Email: hqd4bz (at) virginia (dot) edu

Office: Kerchof 401

Office Hours: MW 3:30 - 4:30; Thursday 1:00 - 2:00

I am a fifth-year graduate student at University of Virginia. My thesis advisor is Andrew Obus. My research interests are Arithmetic Geometry, Algebraic Number Theory and Galois Theory. In particular, I am working on the lifting problem for curves and deformations of Artin-Schreier-Witt covers.

I am on the Job Market! Here are my CV and my research statement.

1. Connectedness of the Moduli space of Artin-Schreier curves of fixed genus, 2017. Submitted.

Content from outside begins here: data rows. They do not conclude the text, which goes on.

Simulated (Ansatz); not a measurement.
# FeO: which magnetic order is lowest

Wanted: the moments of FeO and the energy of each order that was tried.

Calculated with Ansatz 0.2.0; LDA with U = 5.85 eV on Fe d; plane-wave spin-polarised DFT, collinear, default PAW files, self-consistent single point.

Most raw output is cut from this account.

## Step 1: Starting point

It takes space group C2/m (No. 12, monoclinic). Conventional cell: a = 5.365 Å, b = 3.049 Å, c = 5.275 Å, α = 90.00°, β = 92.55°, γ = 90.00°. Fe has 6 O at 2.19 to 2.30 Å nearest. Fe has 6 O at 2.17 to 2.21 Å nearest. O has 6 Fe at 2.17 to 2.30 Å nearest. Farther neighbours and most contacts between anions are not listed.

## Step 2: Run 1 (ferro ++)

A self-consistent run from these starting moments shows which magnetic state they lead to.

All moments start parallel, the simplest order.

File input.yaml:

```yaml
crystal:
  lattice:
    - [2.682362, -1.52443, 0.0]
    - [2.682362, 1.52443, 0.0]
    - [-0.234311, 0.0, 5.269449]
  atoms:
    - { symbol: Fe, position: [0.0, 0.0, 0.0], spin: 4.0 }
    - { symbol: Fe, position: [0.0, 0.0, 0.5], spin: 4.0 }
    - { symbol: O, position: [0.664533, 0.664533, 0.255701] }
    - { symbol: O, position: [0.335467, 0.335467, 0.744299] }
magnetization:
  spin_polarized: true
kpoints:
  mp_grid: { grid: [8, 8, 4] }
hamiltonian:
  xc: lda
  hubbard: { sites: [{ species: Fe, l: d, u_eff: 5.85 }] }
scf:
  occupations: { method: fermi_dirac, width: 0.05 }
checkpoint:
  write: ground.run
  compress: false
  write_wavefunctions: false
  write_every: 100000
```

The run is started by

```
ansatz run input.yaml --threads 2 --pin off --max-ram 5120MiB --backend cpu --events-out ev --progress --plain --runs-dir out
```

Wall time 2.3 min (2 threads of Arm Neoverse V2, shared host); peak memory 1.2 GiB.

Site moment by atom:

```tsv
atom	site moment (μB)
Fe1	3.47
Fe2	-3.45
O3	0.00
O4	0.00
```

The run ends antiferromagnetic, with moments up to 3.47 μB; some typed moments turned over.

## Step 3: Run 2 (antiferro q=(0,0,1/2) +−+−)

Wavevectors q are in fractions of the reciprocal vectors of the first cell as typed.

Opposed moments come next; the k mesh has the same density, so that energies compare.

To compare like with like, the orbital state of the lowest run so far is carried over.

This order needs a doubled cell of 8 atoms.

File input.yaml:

1. The refined cyclic local lifting problem for curves. I am trying to prove that local cyclic extensions are liftable in towers. That is, given a local G-extension k[[z]]/k[[t]] with G cyclic and a lift R[[S]]/R[[T]] of a subextension k[[s]]/k[[t]] to characteristic zero, is there a lift of k[[z]]/k[[t]] to characteristic zero that containing R[[S]]/R[[T]] as a subextension? One can learn more about the lifting problem from this paper written by Andrew Obus.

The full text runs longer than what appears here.